The lower amount is plus 3%, which is 103. Is there a trick to this that I am missing?
Hard this say because I did not see a time frame
Doesn’t it depend on the length of the loan and how the interest rate is compounded? A ten year loan with a daily compounded interest rate of 3% will give you a different answer. The length of the loan being more a factor than the compound rate.
No trick. The point is people are so stupid as to not even know something so fundamental.
I had a high school friend of mine (when we well into our 50s) call me up onetime for help with his mortgage. I was a mortgage banker at the time and he figured I could help. His problem was that he and his wife had a big fight (over money or the lack of it because of their high spending habits), separated and now had decided to get a divorce. His wife paid the bills and stopped paying the house loan with they separated and now the mortgage lender was on his doorstep foreclosing. He could not understand that when his wife stopped paying the monthly payments on the mortgage, that put the loan into default. He had lost his job and she got a lower paying one but they didn't have any savings from which to bring the loan current. In situations like this, the lender requires the loan be brought current and won't allow partial or smaller payments to try and catch up. The longer I talked to him explaining the basics of the financial world he was in, the more I realized he didn't have a clue about financial affairs and had skated through life not knowing what he was doing with his money. He was basically, a financial illiterate. He eventually lost the house but never understood the process.
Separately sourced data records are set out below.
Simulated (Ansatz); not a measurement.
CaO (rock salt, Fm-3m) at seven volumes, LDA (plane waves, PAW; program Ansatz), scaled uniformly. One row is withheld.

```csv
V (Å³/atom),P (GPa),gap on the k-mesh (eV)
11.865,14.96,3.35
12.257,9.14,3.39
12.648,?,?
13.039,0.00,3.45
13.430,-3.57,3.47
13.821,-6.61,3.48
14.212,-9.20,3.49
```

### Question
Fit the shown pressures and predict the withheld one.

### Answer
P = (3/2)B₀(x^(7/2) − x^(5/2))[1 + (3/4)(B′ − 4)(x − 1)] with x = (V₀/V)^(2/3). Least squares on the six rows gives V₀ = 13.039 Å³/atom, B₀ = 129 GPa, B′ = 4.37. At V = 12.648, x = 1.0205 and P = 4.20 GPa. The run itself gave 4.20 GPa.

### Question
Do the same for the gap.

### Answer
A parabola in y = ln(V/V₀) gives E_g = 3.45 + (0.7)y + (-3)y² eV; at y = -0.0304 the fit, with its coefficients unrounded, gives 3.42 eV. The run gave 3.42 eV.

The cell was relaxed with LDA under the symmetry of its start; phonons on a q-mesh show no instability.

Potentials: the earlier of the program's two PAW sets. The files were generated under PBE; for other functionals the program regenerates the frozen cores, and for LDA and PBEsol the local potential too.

How adults can go their whole life without learning the basics about how things work, is beyond me.
RE: The lower amount is plus 3%, which is 103. Is there a trick to this that I am missing?
You belong to the 49%.
jk
The questions are so poorly written, it’s amazing anyone could answer anything.
Back in 1977, I tried to borrow $100 dollars from an Oklahoma bank. The interest was 25%. I was desperate and agreed to those terms. Then they turned me down.
When I retired in 2008, I put my retirement funds in a different bank. I always remember how the Oklahoma bank lost my accounts because of this.